ZURICH (Reuters) - Germany has tightened border controls with southern neighbor Switzerland to choke off a flow of illegal immigrants, Swiss Finance Minister Ueli Maurer said, calling it evidence that Germany has withdrawn its welcome mat for migrants.
Germany’s interior ministry confirmed border staffing had been reinforced.
More than a million people fleeing war and poverty in the Middle East, Africa and elsewhere arrived in Germany last year. The mood towards them has soured after a spate of attacks on civilians last month, including three carried out by migrants.
Switzerland itself has cracked down on migrants — many of them African — trying to enter from southern neighbor Italy after crossing the Mediterranean. Humanitarian groups are scrutinizing if the stance violates human rights conventions, which Swiss officials insist they will safeguard.
Maurer, who as finance minister oversees border guards, used the tougher German line to justify Switzerland’s approach of sending back to Italy up to 1,000 migrants a day trying to transit to Germany or other points north without valid papers and without applying for asylum in Switzerland.
“Germany is consistently securing the border to Switzerland,” Maurer told a weekend congress of the right-wing Swiss People’s Party (SVP), according to remarks reported by the NZZ am Sonntag paper and confirmed by his ministry.
The main transit path to Germany last year was the Balkan route via Austria, but as border controls have been tightened, more people are traveling via the Mediterranean and Italy.
NZZ am Sonntag cited German federal police in Berlin as saying they caught 3,385 illegal immigrants from Switzerland so far this year, up 40 percent from a year ago.
Maurer said German authorities had assigned an additional roughly 90 border guards and 40 police officers to the border segment to turn back illegal migrants from Switzerland, adding: “Germany has clearly moved away from its welcoming attitude.”
Asked about Maurer’s remarks, Germany’s interior ministry confirmed that federal police were deployed at the Swiss border to detain and expel people who violate entry requirements and do not seek formal protection.

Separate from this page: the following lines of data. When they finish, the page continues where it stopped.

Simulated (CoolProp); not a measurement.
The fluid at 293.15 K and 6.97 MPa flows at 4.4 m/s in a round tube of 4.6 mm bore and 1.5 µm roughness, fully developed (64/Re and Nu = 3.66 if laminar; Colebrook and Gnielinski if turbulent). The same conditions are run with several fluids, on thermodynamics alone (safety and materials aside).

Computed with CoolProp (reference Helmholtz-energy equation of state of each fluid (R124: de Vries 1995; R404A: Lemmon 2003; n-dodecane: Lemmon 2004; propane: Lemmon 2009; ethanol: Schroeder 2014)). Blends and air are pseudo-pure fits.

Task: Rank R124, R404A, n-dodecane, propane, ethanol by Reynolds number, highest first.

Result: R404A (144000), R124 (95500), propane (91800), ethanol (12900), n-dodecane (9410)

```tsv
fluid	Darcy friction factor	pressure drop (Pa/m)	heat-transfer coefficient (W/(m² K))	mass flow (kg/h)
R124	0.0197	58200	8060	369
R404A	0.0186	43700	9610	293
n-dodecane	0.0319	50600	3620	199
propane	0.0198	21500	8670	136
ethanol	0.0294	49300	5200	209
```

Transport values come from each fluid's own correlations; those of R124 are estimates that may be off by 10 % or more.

The numbers of such people has been increasing over the last few months and are in the low- to mid-double digits a day, a spokesman said by email, adding: “The development is related to the still significant Mediterranean route to Italy.”
German Chancellor Angela Merkel’s popularity has suffered in the wake of the attacks and 52 percent of Germans think her migrant policy is bad, a poll published this month showed.